We often regulate actors as a proxy for protecting categories of information. Rather than directly protect reading records, for example, we target actors like libraries who are likely to possess them. This approach has proven increasingly untenable in the digital age, where the relevant actors are difficult to identify and constantly shifting. Unanticipated third parties now insert themselves as intermediaries or eavesdroppers in all manner of transactions, even in protected spaces like libraries. Where this happens, actor-defined regimes fail to vindicate their privacy commitments even within the institutions for which they were designed.

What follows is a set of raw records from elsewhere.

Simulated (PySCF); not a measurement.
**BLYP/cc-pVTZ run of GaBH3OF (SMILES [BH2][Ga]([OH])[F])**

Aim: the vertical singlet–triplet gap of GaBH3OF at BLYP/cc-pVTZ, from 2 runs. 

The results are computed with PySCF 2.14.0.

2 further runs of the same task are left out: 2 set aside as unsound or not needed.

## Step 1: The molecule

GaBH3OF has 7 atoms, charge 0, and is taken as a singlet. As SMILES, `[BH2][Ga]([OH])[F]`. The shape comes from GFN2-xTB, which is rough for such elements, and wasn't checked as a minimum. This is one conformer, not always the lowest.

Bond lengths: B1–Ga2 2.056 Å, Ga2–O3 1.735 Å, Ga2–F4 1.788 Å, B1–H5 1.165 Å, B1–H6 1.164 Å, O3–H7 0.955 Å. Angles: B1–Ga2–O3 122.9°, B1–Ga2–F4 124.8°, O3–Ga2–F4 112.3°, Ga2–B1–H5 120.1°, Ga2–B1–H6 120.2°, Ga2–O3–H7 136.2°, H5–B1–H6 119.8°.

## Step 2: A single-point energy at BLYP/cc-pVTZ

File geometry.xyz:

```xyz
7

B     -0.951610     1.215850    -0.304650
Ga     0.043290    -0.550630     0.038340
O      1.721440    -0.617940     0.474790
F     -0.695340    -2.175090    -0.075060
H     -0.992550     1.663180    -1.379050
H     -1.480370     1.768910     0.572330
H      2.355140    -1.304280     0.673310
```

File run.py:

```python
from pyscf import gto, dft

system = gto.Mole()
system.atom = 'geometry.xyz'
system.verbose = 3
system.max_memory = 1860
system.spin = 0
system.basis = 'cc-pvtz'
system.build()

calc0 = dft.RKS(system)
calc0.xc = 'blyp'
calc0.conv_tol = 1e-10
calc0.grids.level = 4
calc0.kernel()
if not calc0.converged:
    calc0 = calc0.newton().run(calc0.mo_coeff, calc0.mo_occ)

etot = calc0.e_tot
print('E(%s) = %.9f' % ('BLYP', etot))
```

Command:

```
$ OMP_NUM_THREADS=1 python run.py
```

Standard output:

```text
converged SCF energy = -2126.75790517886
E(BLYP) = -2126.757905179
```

Libraries provide a clear example of this problem. Private reading historically has been protected through a regime that restricts libraries’ ability to exploit reading records. Yet this regime now fails to protect reading records even in libraries because it does not bind third parties who provide library services digitally. Illustrating the point, Amazon facilitates e-book lending for a number of public and academic libraries. Although Amazon collects detailed reading records from patrons utilizing these services, the library confidentiality regime does not restrict what it can do with the records. These patrons accordingly confront the risks to intellectual privacy the library regime was meant to counter.
This Article proposes a content-defined approach whereby confidentiality obligations would attach to particular types of information regardless of which actors possessed it. Such an approach would not only save extant confidentiality regimes from obsolescence, but also provide a vehicle for extending privacy commitments to future data practices that implicated the same types of sensitive records.